AT&T and Crown Castle International have announced a wireless tower deal totaling $4.85 billion. Under the terms of the deal, AT&T will lease 9,100 of its wireless towers and sell 600 of its wireless towers to Crown Castle. Crown Castle will acquire the rights to all of the towers, in exchange paying AT&T $4.85 billion in cash. Crown Castle will also have the right, at the end of the tower lease periods, to purchase those towers for an estimated $4.2 billion total.
Under the agreement, AT&T will be able to sublease extra capacity from the leased towers for the next 10 years at per month per tower rates that increase 2% annually. The mobile provider also has access to reserve capacity on the towers, and claims that the deal “will have no impact” for its network subscribers.
“This deal will let us monetize our towers while giving us the ability to add capacity as we need it,” said Bill Hogg, SVP of Network Planning and Engineering at AT&T. “And we’ll get additional financial flexibility to continue to invest in our business, maintain a strong balance sheet and return value to our shareholders.”
T-Mobile last year entered into a similar deal with Crown Castle, selling three decades of rights to 7,200 wireless towers to the company for $2.4 billion. Crown Castle International is the largest provider of wireless infrastructure in the U.S. The company operates around 40,000 wireless towers in the U.S., many of them in the country’s largest markets. Crown Castle also provides wireless coverage for nearly all of the Australian wireless market through around 1,700 wireless towers.

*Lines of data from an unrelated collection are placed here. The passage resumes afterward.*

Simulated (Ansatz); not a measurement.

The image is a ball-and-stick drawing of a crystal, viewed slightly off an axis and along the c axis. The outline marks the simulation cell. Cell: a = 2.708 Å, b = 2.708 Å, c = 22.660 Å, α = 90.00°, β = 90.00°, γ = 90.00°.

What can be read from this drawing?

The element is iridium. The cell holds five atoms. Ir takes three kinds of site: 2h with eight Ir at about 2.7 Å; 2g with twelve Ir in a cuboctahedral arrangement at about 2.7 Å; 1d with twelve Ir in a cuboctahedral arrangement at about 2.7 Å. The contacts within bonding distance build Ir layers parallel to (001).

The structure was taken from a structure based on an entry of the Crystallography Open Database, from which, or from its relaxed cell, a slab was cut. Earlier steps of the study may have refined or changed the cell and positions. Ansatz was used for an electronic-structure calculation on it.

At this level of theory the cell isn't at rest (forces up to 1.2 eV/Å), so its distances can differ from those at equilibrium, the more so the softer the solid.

“We are very pleased with our agreement with AT&T, which strengthens our position as the largest provider of shared wireless infrastructure in the US, which we believe is the largest, fastest growing and most profitable wireless market in the world,” said Ben Moreland, CEO of Crown Castle. “Consistent with our focus on the top 100 US markets, nearly half of the AT&T towers are located in the top 50 markets, where we expect the majority of network densification and upgrade activity to occur.